Wool

Don’t worry the sheep.

Dear Word Detective:  This past Thanksgiving, I was reminiscing with my siblings (all raised in NW Oregon, all in our 50s) about a dictate our late father used to hand down: “Don’t wool it around.”  Though we couldn’t collectively come up with a specific example, we all agreed that it was an admonishment not to leave things on the floor or let them get dirty or possibly overused.  This seemed to pertain mostly to clothing, though I have a vague memory of Dad using this phrase to describe what our Labrador puppy, Marcy, did when she played with her stuffed toys — she “wooled them around.”  The image of dog slobber and dirt on something made of cloth is integral to my understanding of the meaning of this phrase, but — if Dad didn’t make it up (and I never heard anyone else use it) — how on earth did it come about?  The whole jolly fam would appreciate an unraveling! — Linda T. Campbell.

Well, if you’re looking for an unraveling, you’ve come to the right place.  Things fall apart around here, and the center?  Fuhgeddaboudit.  Incidentally, did you know that “ravel” and “unravel” are synonyms?  They both come from the obsolete Dutch word “ravelen,” meaning “to entangle,” and both of them can mean either “to untangle” (such as a mystery, which is good) or “to undo and thus tangle” something previously well-ordered (such as a sweater, which is bad).

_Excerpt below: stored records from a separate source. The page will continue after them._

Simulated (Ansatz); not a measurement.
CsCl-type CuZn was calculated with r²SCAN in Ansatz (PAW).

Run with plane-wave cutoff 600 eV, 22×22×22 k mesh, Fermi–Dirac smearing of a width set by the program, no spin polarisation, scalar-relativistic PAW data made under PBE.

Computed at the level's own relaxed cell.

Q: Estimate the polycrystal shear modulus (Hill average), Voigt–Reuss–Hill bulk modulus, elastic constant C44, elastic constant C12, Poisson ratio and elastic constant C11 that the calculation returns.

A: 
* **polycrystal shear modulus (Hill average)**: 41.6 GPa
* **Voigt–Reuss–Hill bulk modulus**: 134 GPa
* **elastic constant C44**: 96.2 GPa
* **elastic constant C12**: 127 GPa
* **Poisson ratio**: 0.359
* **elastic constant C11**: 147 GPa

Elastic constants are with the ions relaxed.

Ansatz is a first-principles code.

In the case of your father’s use of “wool” as a verb, the best I can hope is that I can untangle it a bit, or at least not leave a pile of tangled logic on the floor where the dog can get it.  I had never heard of anyone using “wool” as your father did, and apparently I am not alone, because no source that I have found acknowledges “wool” as a verb meaning, as your dad used it, “to mistreat, neglect  or manhandle.”  But I think your father was simply being a bit creative in his use of “wool,” pushing the wool envelope, so to speak.

“Wool” as a noun is, of course, simply the hair of a sheep or, by extension, as the Oxford English Dictionary puts it, “the short soft under-hair or down forming part of the coat of certain hairy or furry animals.”  Beavers, rabbits, and even camels apparently have this sort of “wool.”  The word “wool” has also been applied to anything even remotely wool-like, e.g., steel wool.  “Wool” is, not surprisingly, a very old word and comes from an ancient Germanic root meaning, um, “wool.”

“Wool” as a verb is not as old as the noun, first appearing in the 17th century meaning “to coat or line with wool.”  (There was a verb back in Old English, “wullian,” meaning “to wipe with wool,” but that doesn’t really count.)  In the 19th century, “to wool” acquired the sense of “to stuff with wool” and was also used as verbal shorthand for “to pull the wool over someone’s eyes,” i.e., to deceive or trick.

None of this gets us anywhere near how your father used “wool,” however, so here’s my theory.  Back when keeping sheep and producing wool was truly a cottage industry, much time was spent “picking” the wool shorn from the sheep, picking out the burrs, dirt, etc., before it could be “carded” (combed), spun and sold.  In the 19th century, to “wool” another person was slang for pulling at their hair in a similar fashion, either as teasing or to express anger.  It’s a bit of a stretch, but your father may have had something similar in mind when he said “don’t wool it around,” perhaps meaning not to “pick at it,” “worry” it, or abuse it.  This would also fit well with your dog “worrying” a stuffed toy and gradually picking it apart.  There may also have been the sense of such abuse making the thing “woolier,” fuzzier and more frazzled, than it already was.